Greg Dalton:  Seven billion people.

T. Boone Pickens:  That's right.  They didn't have the people, that’s addition to what they didn't have, but they still had huge swings in what happened.  You've had droughts that went on thousands of years.

Greg Dalton:  Right.  So is it hard to talk about this in Texas, climate change?

T. Boone Pickens:  Do we?

Greg Dalton:  Yeah.

T. Boone Pickens:  Do we talk about it?  You mean, just kind of bump into somebody on the street?

[Laughter]

Greg Dalton:  The last time you were here I remember one of the things you said, “we have a saying in Texas, whatever you're talking, you're talking about money.”  So --

T. Boone Pickens:  You do the same thing in California.  I mean, you talk about money.  I mean, no kidding anybody, we all like to make money.  That's one of the things that makes America so attractive to the world.  I started out -- when I left Oklahoma State with a degree in geology, a wife and a baby, and went to Bartlesville, Oklahoma.  I had a job when I got there.  And I graduated on a Saturday and I went to work Monday morning.  I had $150 when we left Stillwater and went to Bartlesville. And I told you what I had made and lost and all.  And that opportunity, it's for everybody if you want to go after it.  And I think that's unique about our country.
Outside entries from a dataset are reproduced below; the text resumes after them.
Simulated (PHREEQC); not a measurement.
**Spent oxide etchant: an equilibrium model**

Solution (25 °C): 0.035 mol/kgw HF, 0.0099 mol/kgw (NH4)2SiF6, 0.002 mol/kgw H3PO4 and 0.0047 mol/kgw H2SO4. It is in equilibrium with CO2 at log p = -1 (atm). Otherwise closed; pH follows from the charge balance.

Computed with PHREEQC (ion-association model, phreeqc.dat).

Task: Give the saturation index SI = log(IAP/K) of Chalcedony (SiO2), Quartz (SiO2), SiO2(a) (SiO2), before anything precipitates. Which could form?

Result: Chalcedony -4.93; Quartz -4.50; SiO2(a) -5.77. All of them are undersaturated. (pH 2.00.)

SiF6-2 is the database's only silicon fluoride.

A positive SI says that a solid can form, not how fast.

Greg Dalton:  It certainly has served us well.  I'd like to do a lightning round here and ask you a series of yes or no questions, just a quick yes or no.

T. Boone Pickens:  Okay.

Greg Dalton:  The U.S. economy needs to move away from fossil fuels to cleaner forms of energy.  Yes or no?

T. Boone Pickens:  No.

Greg Dalton:  No.  Investing in coal is a good move?

T. Boone Pickens:  No.

Greg Dalton:  BP Capital has made a lot of money in the last six years.

T. Boone Pickens:  Yes. [Laughter] Now why are you laughing at me on that? [Laughter]

Greg Dalton:  I hope you did.  Congratulations.  Yeah, it’s -- I mean, that was -- the economy was in bad shape in 2009.  That was when President Obama came in.  Next question here for Boone Pickens in our lightning round. The Koch Brothers are strengthening American markets and democracy.

T. Boone Pickens:  I'm pretty much in agreement with the Kochs.  There's some things I don't agree with.  You said give you yes or no, I'd say yes.

Greg Dalton:  Okay.  We can come back to that.  Shell Oil is going to lose a lot of money trying to drill in the Arctic.  Yes or no?

T. Boone Pickens:  That's all a timing issue.  I'd say now, I wouldn't do it.

Greg Dalton:  College athletes should be paid and get a share of the economic prosperity that flows from their performance.  

T. Boone Pickens: You know, I'm into that subject pretty good and I was one of the early ones that said you should give -- yes, they should, yes.  I'm not - I'm not talking about going and paying thousands of dollars.  I'm talking about my idea was give them $300 a month. [Laughter] Well, what it was is, the guys get there, they can’t go -- they eat at the training table, food is good, it's fixed for them and gets best results for their bodies, and that's the right thing to do.  But they like to have a night off every once in a while, too.  And so -- I lived in an athletic dorm at Texas A&M.  That was a long, long time ago.  But anyway I would like to see them get some stipend to help them look like the rest of the students on the campus.

Greg Dalton:  Last question, California is a better state than Texas?

[Laughter]

T. Boone Pickens:  Well, better for what?

Greg Dalton:  Yeah. [Laughter] Money, love, sex, business, I don't know. [Laughter] Business.

T. Boone Pickens:  Business?  I don't think there's any comparison.

Greg Dalton:  Yeah, that's a bad one because California is difficult, high cost.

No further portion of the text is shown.